Last Saturday before Holy Saturday, I finally got around to making a Lenten confession. I was hoping that my fellow parishioners were more spiritually on the ball than I was. I was hoping that they had taken advantage of the penance service a few weeks ago, or that they had attended any one of the other confession times offered every Wednesday and Saturday. I was hoping I was the only slacker. But apparently, there are at lease 14 other slackers in my parish and all of them got to church this morning before I did. All 14 were in line ahead of me...All 14.
I had been counting on dashing in, doing what needed to be done, and getting on with my long list of Saturday errands and chores, but when I walked in the door of the church, my heart sank. This was going to take a while. For a brief moment I toyed with the idea of trying slipping out and shooting for the 3:00 confession time in the next town over . But judging by the long line ahead of me, I had procrastinated long enough. I decided to stick it out. What I discovered was that the blessing of the Sacrament of Confession can begin even before stepping into the confessional. Here are some of the blessings of a long confession line…
- More time to pray- I felt pretty well prepared for my Confession. I had gone through an examination of conscience. I had made a mental check list. I had prayed. But in those long minutes while I waited for my turn, I had time to pray for my pastor. I asked the Holy Spirit to give him wisdom. I also prayed a prayer of surrender, of trust. I tend to think the grace of the Sacrament is dependent on my ability to make a good Confession – to remember everything and articulate myself well. And to a certain degree that is true. A good, thorough Confession is probably better than a poor and unprepared Confession. Still, in the end, all grace is a gift – a gift I must receive in faith. So, as I waited my turn, I entrusted my Confession to the Holy Spirit, knowing that He would guide me.

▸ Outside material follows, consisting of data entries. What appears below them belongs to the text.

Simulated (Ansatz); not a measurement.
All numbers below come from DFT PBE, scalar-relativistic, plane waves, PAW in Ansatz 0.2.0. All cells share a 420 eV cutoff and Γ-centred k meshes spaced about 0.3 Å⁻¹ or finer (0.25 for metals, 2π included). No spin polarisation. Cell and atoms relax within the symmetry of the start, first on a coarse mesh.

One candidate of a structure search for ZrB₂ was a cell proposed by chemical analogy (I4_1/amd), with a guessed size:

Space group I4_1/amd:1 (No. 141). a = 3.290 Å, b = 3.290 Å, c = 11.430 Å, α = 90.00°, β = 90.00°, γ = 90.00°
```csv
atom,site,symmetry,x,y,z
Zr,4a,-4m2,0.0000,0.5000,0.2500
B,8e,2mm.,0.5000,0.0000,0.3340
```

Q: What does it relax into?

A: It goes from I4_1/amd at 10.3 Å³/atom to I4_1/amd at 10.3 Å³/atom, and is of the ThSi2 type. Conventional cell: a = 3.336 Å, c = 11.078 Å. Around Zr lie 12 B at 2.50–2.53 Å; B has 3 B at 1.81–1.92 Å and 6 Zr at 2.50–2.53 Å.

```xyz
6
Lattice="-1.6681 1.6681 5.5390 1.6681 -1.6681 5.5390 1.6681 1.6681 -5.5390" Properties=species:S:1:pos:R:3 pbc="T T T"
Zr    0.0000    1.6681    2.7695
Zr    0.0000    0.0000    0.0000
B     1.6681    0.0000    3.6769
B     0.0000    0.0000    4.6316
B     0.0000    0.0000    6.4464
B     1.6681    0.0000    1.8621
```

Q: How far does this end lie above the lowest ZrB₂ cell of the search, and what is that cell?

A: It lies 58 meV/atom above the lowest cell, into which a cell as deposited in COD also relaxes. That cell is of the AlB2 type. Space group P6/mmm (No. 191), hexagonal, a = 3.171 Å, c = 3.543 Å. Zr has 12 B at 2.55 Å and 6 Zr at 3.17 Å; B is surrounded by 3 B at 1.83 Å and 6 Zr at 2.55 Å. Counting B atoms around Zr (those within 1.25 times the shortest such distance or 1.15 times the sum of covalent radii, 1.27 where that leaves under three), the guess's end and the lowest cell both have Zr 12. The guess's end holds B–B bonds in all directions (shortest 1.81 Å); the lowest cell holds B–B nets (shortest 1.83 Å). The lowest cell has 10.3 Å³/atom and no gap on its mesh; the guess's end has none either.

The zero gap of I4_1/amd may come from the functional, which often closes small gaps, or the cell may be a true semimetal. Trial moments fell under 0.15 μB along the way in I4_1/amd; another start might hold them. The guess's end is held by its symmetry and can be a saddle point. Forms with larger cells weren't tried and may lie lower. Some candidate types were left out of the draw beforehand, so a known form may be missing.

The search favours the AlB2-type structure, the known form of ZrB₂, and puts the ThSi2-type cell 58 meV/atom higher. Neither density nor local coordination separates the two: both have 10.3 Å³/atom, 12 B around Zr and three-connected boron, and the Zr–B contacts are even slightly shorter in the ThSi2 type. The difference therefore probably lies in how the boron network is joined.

- Solidarity with other penitents-One of the things I love/don’t love about those Advent and Lenten penance services (like the one I didn’t attend this year) is the long lines. I get tired of standing. I get impatient for my turn. But I love the idea that we are all there for the same purpose. I love to see old people, 20-somethings, young children, families, and everyone in between waiting (and waiting and waiting) to lay our sins before God and ask forgiveness. Confession is always powerful, but there is something exceptional about so many people gathered in one place to confess their sins and to receive the grace of the Sacrament.
- A humbling sense of gratitude- When I am tempted to grumble inwardly about having to stand in a long line, I think about people who don’t have the freedom or the opportunity to go to Confession. Would Catholics living under oppressive regimes or in war-torn regions complain about a 45 minute wait time. How grateful I should be to have to wait in line for Confession!
- Time to read all those pamphlets and fliers in the back of the church- Okay, I didn’t read all of them – not even close. But I did pick up something called Father’s Love Letter. It’s beautiful. A wonderful addition to my Lenten journey.
- It’s a pre-penance- So, it sounds like my time in line was a spiritual exercise in gratitude, patience, and surrender. Ummmm, not entirely. In fact, some to these blessings only occurred to me after the fact. But if nothing else, waiting in a long line for Confession gave me something to offer up. It gave me a chance to practice patience.
I love Confession. Since my conversion in 1999, I have loved going – even though I often dread it and sometimes put if off. Standing in line today helped me realize anew what a blessing this Sacrament is. What a great gift right here at the end of Lent!